The Smith Blog

Works of Bergman and Sondheim come together in film and music Dec. 30 at The Smith

The works of two masters of 20th century film and musical theater are showcased at the Smith Opera House on Sunday, Dec. 30.

The late Swedish film director Ingmar Bergman’s “Smiles of a Summer Night,” will be screened at 2 p.m., and Stephen Sondheim’s musical, “A Little Night Music,” whose story was based on the movie, will be performed by Opera Ithaca at 8 p.m. Opera Ithaca’s intimate concert version of “A Little Night Music” features piano accompaniment and minimal staging, costumes and props. This is the second year that the professional opera company has performed on New Year’s Eve weekend at The Smith.

Both the movie and the musical dive into the messy and unfulfilled romantic lives of an upper class Swedish clan in 1900. Among them, a middle-aged lawyer, Fredrik, his young virgin wife Anne and his religiously repressed son, Henrik; a has-been actress, Desiree, as well as her contemplative teenage daughter, Fredrika, and reflective mother, Madame Armfeldt; a possessive military dragoon, Carl-Magnus, and his drunken wife, Charlotte, and for good measure, a maid and manservant, Petra and Frid. Their misdirected passions, infidelities and frustrations seem to spin hilariously out of control at a party hosted by Madame Armfeldt, thrown on the peak of Swedish summer, a time of year when the sun never sets.

For Bergman, who would have celebrated his 100th birthday this past summer (he died in 2007), the film was his first successful foray into comedy. Released in 1955 when he was already a decade into serious film making, “Smiles of a Summer Night” was his breakout work, winning a special prize at the 1956 Cannes International Film Festival and ushering him onto the world stage. (“The Seventh Seal” and “Wild Strawberries” soon followed.) That “Smiles of a Summer Night” shares elements of an opera narrative is no surprise—Bergman regularly directed theater and opera throughout his career.

Two men and a woman are in a parlor in a scene in Ingmar Bergman's Smiles of a Summer Night.
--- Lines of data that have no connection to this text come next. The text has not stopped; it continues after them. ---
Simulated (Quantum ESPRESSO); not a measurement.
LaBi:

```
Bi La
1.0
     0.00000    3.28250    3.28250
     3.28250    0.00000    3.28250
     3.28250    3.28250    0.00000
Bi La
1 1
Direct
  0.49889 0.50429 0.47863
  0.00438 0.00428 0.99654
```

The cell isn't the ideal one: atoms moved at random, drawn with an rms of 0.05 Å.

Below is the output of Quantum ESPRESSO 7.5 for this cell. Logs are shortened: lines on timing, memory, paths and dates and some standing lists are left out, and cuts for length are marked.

A scene from Smiles of a Summer Night.

Meanwhile Sondheim, back in the early 1970s, was looking for a storyline that spanned no more than a weekend in a single location, and had Greek elements included. Several films were considered, but he chose Bergman’s “Smiles” because, as Bergman told The Guardian in a 2003 profile, it had “the notion of the summer night, in which it is light all the time, so that there is always the promise of sex, but it never quite gets there because the sun never sets.”

Bergman agreed to the adaptation, but only if another title was chosen–so Sondheim borrowed a translation of Mozart’s “Eine Kleine Nachtmusik.” (There was a one-time exception made for the show’s Vienna run.) “A Little Night Music” opened on Broadway in 1973 and became one of Sondheim’s longest running musicals, and its iconic song, “Send in the Clowns,” became a commercial best-seller as sung by Judy Collins, Frank Sinatra and countless others.

Sondheim, now 88, summarized “A Little Night Music” as a work about “flirtation, the wasting of time and the manipulation of people.”

Ron Loyd plays Fredrik in Opera Ithaca’s A Little Night Music.

Baritone Ron Loyd, who stars as Fredrik in Opera Ithaca’s production, says Sondheim shed some of the darker elements that rippled through the surface humor of Bergman’s film. As to what Opera Ithaca’s concert version, directed by Norm Johnson and conducted by Richard Montgomery, will add to “A Little Night Music,” Loyd describes it this way:

“Our specific production is going to be done in a way that is intimate enough that you can get all the story lines and nuisances and gems that you may not get in a grand opera scale. Because it’s done in an opera setting, with opera singers and musicians, it is not an amplified experience as in a more typical musical theater setting. So that lends a different tonality in away. You get richer experience of voice, of projection, of an energy that is different.”

As a musical with a fair amount of spoken dialogue (written in this case by Hugh Wheeler), “A Little Night Music” is a book show that has increasingly become a crossover work for opera companies to take on, says Loyd.

“Once you grasp your character as a singer, it forms the character as a speaker and actor. Speaking on stage is like singing, anway, but with speaking, you have the opportunity to make your own pace and pitches and levels. How you bring your voice up or down–it’s very musical. I think of it as a form of melody, in a way,” he adds.

Loyd also believes “A Little Night Music’s” melodies, written in variations of 3/4  time with lots of word play, will engage the audience as much as it has engaged the cast. “I wouldn’t be surprised if people walk out singing some of the bigger themes.”